With C# being one of the most popular languages for developing Windows desktop applications and games, the demand for skilled C# developers is high. It’s the fourth most in-demand language in job posts that explicitly require specific programming language skills. And employers are becoming increasingly thorough with their interviewing process. The coding interview is your chance to shine. Hence, it’s crucial not just to know C# but also to be able to apply the concepts under the constraints of an interview.

In this guide, you will find key C# interview questions that range from intermediate to advanced levels. These questions are designed to test a variety of your C# skills, with each one focusing on a different aspect of the language. By the time you’re done with this guide, you’ll not only have a deeper understanding of C#, but also be well prepared to handle even the toughest C# interview questions.

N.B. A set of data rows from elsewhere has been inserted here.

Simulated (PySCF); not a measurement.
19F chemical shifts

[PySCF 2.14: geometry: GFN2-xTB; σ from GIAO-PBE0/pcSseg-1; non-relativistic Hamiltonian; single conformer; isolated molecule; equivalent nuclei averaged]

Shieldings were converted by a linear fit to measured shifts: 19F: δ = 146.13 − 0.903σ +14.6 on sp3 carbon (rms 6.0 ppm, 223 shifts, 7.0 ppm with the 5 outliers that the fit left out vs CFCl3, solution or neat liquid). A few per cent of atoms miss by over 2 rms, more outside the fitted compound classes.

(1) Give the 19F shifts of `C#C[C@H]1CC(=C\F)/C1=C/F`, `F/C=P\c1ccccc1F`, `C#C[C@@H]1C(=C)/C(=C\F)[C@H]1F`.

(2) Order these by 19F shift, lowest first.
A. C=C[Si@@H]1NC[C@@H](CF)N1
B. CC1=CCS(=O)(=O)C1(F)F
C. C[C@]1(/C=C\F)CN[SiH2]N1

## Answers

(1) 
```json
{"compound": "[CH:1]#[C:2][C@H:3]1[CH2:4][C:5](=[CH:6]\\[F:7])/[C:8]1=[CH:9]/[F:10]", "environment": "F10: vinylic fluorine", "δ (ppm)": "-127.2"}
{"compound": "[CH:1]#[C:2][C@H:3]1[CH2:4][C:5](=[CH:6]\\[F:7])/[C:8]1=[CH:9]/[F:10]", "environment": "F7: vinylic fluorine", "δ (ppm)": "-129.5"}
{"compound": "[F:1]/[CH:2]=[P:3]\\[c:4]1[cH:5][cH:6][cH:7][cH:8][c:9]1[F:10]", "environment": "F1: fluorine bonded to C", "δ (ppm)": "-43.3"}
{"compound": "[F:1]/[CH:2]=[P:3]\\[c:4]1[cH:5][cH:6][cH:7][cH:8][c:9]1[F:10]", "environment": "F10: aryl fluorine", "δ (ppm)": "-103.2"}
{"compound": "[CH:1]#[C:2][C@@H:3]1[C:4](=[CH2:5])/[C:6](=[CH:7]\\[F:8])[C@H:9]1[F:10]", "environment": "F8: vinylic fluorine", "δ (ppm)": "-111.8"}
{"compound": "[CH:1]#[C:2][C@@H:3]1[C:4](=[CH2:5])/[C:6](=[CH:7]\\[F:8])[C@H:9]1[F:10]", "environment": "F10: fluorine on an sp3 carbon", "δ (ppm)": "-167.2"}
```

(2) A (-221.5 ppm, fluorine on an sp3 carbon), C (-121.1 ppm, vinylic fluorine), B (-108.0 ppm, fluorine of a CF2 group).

Understanding C# Programming

C#  — pronounced “C-Sharp” — is a modern, general-purpose programming language developed by Microsoft as part of its .NET initiative. As a language, C# is object-oriented, statically typed, and built on the syntax and semantics of C and C++, making it familiar and relatively easy to learn for anyone with a background in these languages.

Why does C# matter, you ask? Well, it’s all about its power and versatility. C# is the go-to language for developing Windows desktop applications and games, thanks to the powerful .NET framework that supports it. From creating sophisticated user interfaces to handling complex business logic, C# provides developers with the tools they need to build robust and scalable applications.

One of the notable features of C# is its strong type system, which reduces runtime errors and improves code maintainability. C# also supports features like automatic garbage collection, exception handling, and LINQ (Language Integrated Query) that can make your code cleaner and more efficient.

Additionally, the rise of Unity, a popular game engine that uses C#, has bolstered the demand for C# developers in the gaming industry. As the language continues to evolve, so too do the opportunities for those who master it.

What a C# Interview Looks Like

Stepping into a C# interview can be a unique experience. While every company has its own interviewing style, there are some common patterns you’re likely to encounter.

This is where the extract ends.